Simon & Schuster Books for Young Readers; 144 pages; realistic fiction; ages 12 and up; ISBN: 978-1-4424-0343-7.
Bobby is 16, a good student who's planning to attend college. He's also a single father. Feather is the baby's name, and Nia is the mother, and we find out why she's no longer around as Angela Johnson's narrative unfolds, crisscrossing back and forth in time as it covers various events that have occurred in Bobby's life. Nia and he are presented with the option of giving Feather up for adoption, but once their lives are changed forever, Bobby decides to bring Feather home—to his mom's home, that is, and despite being a loving, attentive grandmother, she has no intention of taking care of Feather whenever her son is too tired or too busy with schoolwork to do it himself.

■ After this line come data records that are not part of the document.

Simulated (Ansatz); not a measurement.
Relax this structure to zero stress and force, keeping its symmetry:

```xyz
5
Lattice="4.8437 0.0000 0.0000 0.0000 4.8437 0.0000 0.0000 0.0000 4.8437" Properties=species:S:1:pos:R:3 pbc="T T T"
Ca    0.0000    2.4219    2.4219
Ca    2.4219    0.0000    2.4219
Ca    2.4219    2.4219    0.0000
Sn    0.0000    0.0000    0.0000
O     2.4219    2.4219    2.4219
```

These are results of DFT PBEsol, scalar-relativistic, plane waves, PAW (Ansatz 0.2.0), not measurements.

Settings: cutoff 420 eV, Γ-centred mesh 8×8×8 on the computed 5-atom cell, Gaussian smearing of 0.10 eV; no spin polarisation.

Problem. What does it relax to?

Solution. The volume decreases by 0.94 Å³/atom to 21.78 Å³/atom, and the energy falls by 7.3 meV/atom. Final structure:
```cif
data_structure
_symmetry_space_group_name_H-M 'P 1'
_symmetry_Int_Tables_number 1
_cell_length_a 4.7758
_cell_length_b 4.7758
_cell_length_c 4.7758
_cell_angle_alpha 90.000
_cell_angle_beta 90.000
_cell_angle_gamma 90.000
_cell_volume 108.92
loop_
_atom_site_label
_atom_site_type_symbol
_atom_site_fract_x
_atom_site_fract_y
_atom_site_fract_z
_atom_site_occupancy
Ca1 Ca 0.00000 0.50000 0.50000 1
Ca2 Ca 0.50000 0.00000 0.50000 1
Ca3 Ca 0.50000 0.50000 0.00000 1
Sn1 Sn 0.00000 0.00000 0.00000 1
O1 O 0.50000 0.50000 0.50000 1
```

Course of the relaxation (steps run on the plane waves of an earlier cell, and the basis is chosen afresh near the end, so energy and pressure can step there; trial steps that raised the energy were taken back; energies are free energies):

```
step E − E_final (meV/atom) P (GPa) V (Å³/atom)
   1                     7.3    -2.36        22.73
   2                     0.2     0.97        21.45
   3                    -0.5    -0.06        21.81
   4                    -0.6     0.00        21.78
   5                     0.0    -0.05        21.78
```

The "tough love" reticence Bobby's mother displays as she adamantly refuses to let him deflect any of his parental responsibilities onto her, is my favorite aspect of The First Part Last. It's nice to see a pregnancy-centered "problem" novel for tweens and teens that's told from the father's perspective—one who doesn't leave the hard work to the mother—but the revelation of why Nia isn't around tips the story into soap-opera territory, and the conclusion pours on the schmaltz. Still, the novel's good qualities outweigh the bad.
Winner of the 2004 Michael L. Printz Award and 2004 Coretta Scott King Award. For further reading, check out Angela Johnson's Heaven (1998), another Coretta Scott King Award winner, in which Bobby makes his first appearance.